INDIANAPOLIS—Michigan football coach Jim Harbaugh looked comfortable when he walked into Indianapolis Bishop Chatard’s (Indianapolis) football facility this morning wearing his usual blue sweatshirt and khaki pants.
At Michigan’s first satellite camp of the month, he strode under a “Go Blue” banner, intended for the home teams, yet perfectly appropriate to welcome the Wolverines.
Standing inside a concession stand, fans found him and he gladly obliged their requests.
One man wanted him to autograph a 20-year-old Indianapolis Colts No. 4 jersey, from Harbaugh’s playing days. A steady stream of kids — and parents — wanted photos.
This likely will be the scene for the next 30 days, as Harbaugh and his coaching staff work their nationwide satellite camp tour of at least 35 sites.

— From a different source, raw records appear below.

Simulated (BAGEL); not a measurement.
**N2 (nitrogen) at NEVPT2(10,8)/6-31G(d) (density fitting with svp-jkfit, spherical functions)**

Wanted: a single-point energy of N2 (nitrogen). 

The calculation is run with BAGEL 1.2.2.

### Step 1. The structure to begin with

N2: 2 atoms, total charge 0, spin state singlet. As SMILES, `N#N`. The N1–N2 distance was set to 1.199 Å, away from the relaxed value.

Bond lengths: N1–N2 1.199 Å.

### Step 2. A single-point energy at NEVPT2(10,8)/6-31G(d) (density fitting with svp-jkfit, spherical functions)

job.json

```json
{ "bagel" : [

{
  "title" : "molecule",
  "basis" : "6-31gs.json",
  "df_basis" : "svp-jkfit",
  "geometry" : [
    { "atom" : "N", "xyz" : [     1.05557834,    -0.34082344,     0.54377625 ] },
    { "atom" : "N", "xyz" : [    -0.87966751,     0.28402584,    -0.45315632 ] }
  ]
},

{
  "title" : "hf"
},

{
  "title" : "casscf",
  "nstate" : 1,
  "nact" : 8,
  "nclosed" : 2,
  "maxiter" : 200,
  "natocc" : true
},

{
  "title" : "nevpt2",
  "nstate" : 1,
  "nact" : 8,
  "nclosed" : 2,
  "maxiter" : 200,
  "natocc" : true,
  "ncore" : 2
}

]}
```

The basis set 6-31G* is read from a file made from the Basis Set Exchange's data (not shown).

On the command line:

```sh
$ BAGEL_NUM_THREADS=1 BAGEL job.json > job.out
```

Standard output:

Last year’s camp tour opening at Bishop Chatard was more tense, telling the campers at the start that he and his coaches could not talk about recruiting. On Wednesday, the subject was simply avoided.
A year ago, he was cautious about taking photos with kids because of how it could be interpreted by the NCAA as singling out certain players. This year, the camp lined up every camper for a photo with Harbaugh at the start so everyone had one.
There was a massive Michigan presence with seven assistants and a number of other U-M football staffers on hand to assist.
This was Harbaugh where he wanted to be, physically diving into the drills. Throwing in the quarterback competition, showing defensive backs how to backpedal, running backs to run with force and sucked in by the big hits.
His past favorite game of the rugby-style “Peru ball” was absent as he said there were too many other drills and competitions to jam into the three-hour event.
Ever the showman, Harbaugh took off his well-worn navy sweatshirt to reveal a blue Indianapolis Colts shirt with Andrew Luck’s name and number 12 on it.
On Wednesday, he spoke to the 220-plus campers — about 140 for football and another 80 for volleyball, lacrosse and cheerleading.
“This is your opportunity in the athletic world,” Harbaugh told them as the day began at 9 a.m., eschewing the microphone to use his “coach voice.” He implored that they “practice with an enthusiasm unknown to mankind.”
Then he ticked off his bullet points for the camp that they should “come away having learned something and be more confident about yourself” and “Meet somebody, strike up a friendship. … Make an ally.”
Proudly, he spoke about “something cool” from a day earlier. Harbaugh was packing to leave when his preschool-age son, Jack, told him he wanted to go on the trip.
“What that meant to me, I got wound up,” he said, with Jack a few feet away in an orange “Ditka” shirt for Harbaugh’s former Bears coach. “I’m never going to forget that, from now until I’m laid in the ground.”
Harbaugh’s point was that players should appreciate those around him. “Have an attitude of gratitude. Thank somebody when you leave here today.”
Harbaugh is putting twists on U-M’s three dozen camps when he can. In Indy, it was having former NFL quarterback and former Colt Matt Hasselbeck speak to the campers. Then Harbaugh gathered them to get started.
“Let’s have a winning day,” he told them. “Let’s go to bed a little sore, a little tired, knowing that we got better today.”